The U.S. government is the nation’s largest energy consumer. It accounted for 1.5 percent of the country’s total energy use in 2009 (the most recent year for which figures are available) and spent $24.5 billion the previous year on fuel and electricity for its roughly 500,000 buildings and 600,000 vehicles.
Two senators want to require the government to reduce these numbers and help federal agencies meet President Obama’s 2009 demand to cut down on their emissions 28 percent by 2020. The Energy Savings and Industrial Competitiveness Act, introduced on Thursday by New Hampshire Democrat Jeanne Shaheen and Ohio Republican Rob Portman, would force agencies to invest in energy-saving software and other technologies to help manage power use in federal buildings and in big, energy-guzzling data centers. It would also require them to redesign and consolidate data centers to save power.
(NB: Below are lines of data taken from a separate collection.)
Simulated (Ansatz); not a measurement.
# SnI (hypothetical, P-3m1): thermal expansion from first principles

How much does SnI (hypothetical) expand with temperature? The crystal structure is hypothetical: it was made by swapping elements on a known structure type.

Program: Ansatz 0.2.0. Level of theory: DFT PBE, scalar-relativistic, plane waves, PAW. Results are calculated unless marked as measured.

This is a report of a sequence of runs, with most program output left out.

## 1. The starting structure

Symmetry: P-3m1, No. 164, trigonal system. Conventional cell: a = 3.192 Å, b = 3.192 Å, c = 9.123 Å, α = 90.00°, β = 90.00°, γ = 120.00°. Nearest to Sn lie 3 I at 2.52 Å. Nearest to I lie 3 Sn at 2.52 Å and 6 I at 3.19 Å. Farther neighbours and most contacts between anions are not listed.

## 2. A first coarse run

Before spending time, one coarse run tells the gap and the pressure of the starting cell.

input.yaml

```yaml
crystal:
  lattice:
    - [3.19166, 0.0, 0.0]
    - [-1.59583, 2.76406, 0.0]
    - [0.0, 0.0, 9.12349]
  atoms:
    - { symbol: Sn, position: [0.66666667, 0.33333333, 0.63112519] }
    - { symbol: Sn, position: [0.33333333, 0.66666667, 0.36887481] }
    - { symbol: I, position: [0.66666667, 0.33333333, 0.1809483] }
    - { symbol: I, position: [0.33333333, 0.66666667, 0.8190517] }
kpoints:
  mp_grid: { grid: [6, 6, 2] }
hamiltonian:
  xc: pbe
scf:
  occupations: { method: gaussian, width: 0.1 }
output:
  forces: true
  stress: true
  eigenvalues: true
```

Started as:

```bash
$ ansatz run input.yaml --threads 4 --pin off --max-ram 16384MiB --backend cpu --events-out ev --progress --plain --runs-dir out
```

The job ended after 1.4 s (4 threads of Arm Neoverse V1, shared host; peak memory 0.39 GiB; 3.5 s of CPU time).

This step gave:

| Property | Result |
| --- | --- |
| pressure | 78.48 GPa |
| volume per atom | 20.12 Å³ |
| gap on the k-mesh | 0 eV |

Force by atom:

In response to protests from environmental groups, companies including Apple (AAPL), Google (GOOG), and Facebook (FB) have already redesigned their data centers to make them more fuel-efficient by doing such things as installing thermostats and energy-monitoring software that can slow systems down during off-peak hours.
Robert Mosher, director of government relations at the Washington (D.C.)-based Alliance to Save Energy, says the government is likely to adopt similar tools if the bill passes, which would give a huge boost to the fast-growing fuel-efficiency industry. Citing a study by the American Council for an Energy-Efficient Economy, Mosher says the bill would support 93,000 jobs by 2020. That’s one reason it has widespread support from both environmentalists and the private sector, including the National Association of Manufacturers—no friend of the Obama administration’s environmental initiatives. Dozens of companies, including AT&T (T) and General Electric (GE), have also signed on.
Especially attractive to companies: The bill also offers financing for owners of commercial and residential buildings to buy technologies that cut down on fuel use. And it contains no penalties for businesses that don’t meet set targets. Unlike most other environmental proposals—auto emissions, cap and trade—it’s almost all carrot, no stick.